Women & Power: A Manifesto by Mary Beard

This book is much shorter than I expected, but then it is a couple of lectures that have been turned into essays. The essays are quite smart and highlighted some things I’d certainly never considered.

The first essay begins by focusing on a scene I’d never given much thought to: in the Odyssey, Odysseus’ house is filled with suitors who want to marry Penelope, the assumed widow. A bard starts playing a sad song about all the men who went away to Troy and died. Penelope is overwrought with sorrow and asks the bard to sing a different tune. Telemachus rebukes her and tells her, basically, go do a bunch of womanly things, public speech is men’s work and I’m in charge here! Beard then goes on to draw parallels between that scene and other pieces from art, history, and literature from then to the present day.

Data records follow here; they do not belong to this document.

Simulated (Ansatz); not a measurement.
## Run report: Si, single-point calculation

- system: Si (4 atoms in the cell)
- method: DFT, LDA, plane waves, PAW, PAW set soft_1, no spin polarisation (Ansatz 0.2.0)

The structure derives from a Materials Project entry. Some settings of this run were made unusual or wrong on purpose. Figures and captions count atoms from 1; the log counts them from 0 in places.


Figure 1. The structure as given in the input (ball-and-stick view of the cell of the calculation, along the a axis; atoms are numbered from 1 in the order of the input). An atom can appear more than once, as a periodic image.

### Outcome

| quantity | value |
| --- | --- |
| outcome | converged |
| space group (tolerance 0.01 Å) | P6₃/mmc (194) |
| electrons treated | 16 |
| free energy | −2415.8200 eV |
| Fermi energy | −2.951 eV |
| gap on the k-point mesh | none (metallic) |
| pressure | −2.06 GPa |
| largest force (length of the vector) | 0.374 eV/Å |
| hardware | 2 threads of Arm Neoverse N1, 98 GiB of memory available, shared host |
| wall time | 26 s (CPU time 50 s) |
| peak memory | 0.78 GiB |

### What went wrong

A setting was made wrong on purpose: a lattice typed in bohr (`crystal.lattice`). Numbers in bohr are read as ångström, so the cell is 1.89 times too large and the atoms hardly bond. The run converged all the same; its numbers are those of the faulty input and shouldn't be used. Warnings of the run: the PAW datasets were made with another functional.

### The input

The second essay is more about the ways that women are permitted (or not) to engage in the political sphere. She makes a compelling case that, even though we may not consider it, art and literature from the Ancient Greek and Roman worlds cast a long shadow that influences us still today. (For example, the imagery of Medusa as it’s been used through time.)

The only quibble I’d have with the book is that it’s not a manifesto. Beard has no call to action, no ideas for what to do. That being said, I think she’s doing a valuable service raising these parallels between the culture of antiquity and that of the present. Check it out! It’s a quick read.